Re: [RFC v2] mm: Multi-Gen LRU: fix use mm/page_idle/bitmap

From: Yu Zhao
Date: Sat Dec 16 2023 - 16:07:51 EST


On Fri, Dec 15, 2023 at 3:53 AM Henry Huang <henry.hj@xxxxxxxxxxxx> wrote:
>
> On Fri, Dec 15, 2023 at 14:46 PM Yu Zhao <yuzhao@xxxxxxxxxx> wrote:
> > >
> > > Thanks for replying this RFC.
> > >
> > > > 1. page_idle/bitmap isn't a capable interface at all -- yes, Google
> > > > proposed the idea [1], but we don't really use it anymore because of
> > > > its poor scalability.
> > >
> > > In our environment, we use /sys/kernel/mm/page_idle/bitmap to check
> > > pages whether were accessed during a peroid of time.
> >
> > Is it a production environment? If so, what's your
> > 1. scan interval
> > 2. memory size
>
> > I'm trying to understand why scalability isn't a problem for you. On
> > an average server, there are hundreds of millions of PFNs, so it'd be
> > very expensive to use that ABI even for a time interval of minutes.
>
> Thanks for replying.
>
> Our scan interval is 10 minutes and total memory size is 512GB.
> We perferred to reclaim pages which idle age > 1 hour at least.

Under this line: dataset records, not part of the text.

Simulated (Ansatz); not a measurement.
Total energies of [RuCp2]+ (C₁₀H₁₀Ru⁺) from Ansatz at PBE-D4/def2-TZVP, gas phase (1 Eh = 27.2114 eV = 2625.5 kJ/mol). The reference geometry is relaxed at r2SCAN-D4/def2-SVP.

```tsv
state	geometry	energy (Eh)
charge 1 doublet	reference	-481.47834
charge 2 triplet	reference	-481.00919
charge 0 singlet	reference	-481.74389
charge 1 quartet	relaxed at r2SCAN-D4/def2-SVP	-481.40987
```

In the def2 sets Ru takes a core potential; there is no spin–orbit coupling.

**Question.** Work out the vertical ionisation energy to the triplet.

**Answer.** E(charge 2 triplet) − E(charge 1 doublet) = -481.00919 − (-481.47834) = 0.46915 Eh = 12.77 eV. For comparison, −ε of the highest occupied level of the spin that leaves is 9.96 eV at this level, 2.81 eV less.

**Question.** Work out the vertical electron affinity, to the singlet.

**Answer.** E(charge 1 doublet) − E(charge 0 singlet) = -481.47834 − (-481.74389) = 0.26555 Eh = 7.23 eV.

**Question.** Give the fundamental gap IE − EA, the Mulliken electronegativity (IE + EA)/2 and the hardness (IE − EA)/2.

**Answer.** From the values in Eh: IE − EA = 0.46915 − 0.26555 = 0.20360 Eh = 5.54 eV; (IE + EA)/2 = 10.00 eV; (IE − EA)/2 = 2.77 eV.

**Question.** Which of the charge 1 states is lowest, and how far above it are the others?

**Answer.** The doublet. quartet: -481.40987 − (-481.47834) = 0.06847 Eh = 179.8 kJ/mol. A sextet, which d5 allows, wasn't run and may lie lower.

Yes, that makes sense. We have similar use cases, details below.

> > > We manage all pages
> > > idle time in userspace. Then use a prediction algorithm to select pages
> > > to reclaim. These pages would more likely be idled for a long time.
>
> > "There is a system in place now that is based on a user-space process
> > that reads a bitmap stored in sysfs, but it has a high CPU and memory
> > overhead, so a new approach is being tried."
> > https://lwn.net/Articles/787611/
> >
> > Could you elaborate how you solved this problem?
>
> In out environment, we found that we take average 0.4 core and 300MB memory
> to do scan, basic analyse and reclaim idle pages.
>
> For reducing cpu & memroy usage, we do:
> 1. We implement a ratelimiter to control rate of scan and reclaim.
> 2. All pages info & idle age were stored in local DB file. Our prediction
> algorithm don't need all pages info in memory at the same time.
>
> In out environment, about 1/3 memory was attemped to allocate as THP,
> which may save some cpu usage of scan.
>
> > > We only need kernel to tell use whether a page is accessed, a boolean
> > > value in kernel is enough for our case.
> >
> > How do you define "accessed"? I.e., through page tables or file
> > descriptors or both?
>
> both
>
> > > > 2. PG_idle/young, being a boolean value, has poor granularity. If
> > > > anyone must use page_idle/bitmap for some specific reason, I'd
> > > > recommend exporting generation numbers instead.
> > >
> > > Yes, at first time, we try using multi-gen LRU proactvie scan and
> > > exporting generation&refs number to do the same thing.
> > >
> > > But there are serveral problems:
> > >
> > > 1. multi-gen LRU only care about self-memcg pages. In our environment,
> > > it's likely to see that different memcg's process share pages.
> >
> > This is related to my question above: are those pages mapped into
> > different memcgs or not?
>
> There is a case:
> There are two cgroup A, B (B is child cgroup of A)
> Process in A create a file and use mmap to read/write this file.
> Process in B mmap this file and usually read this file.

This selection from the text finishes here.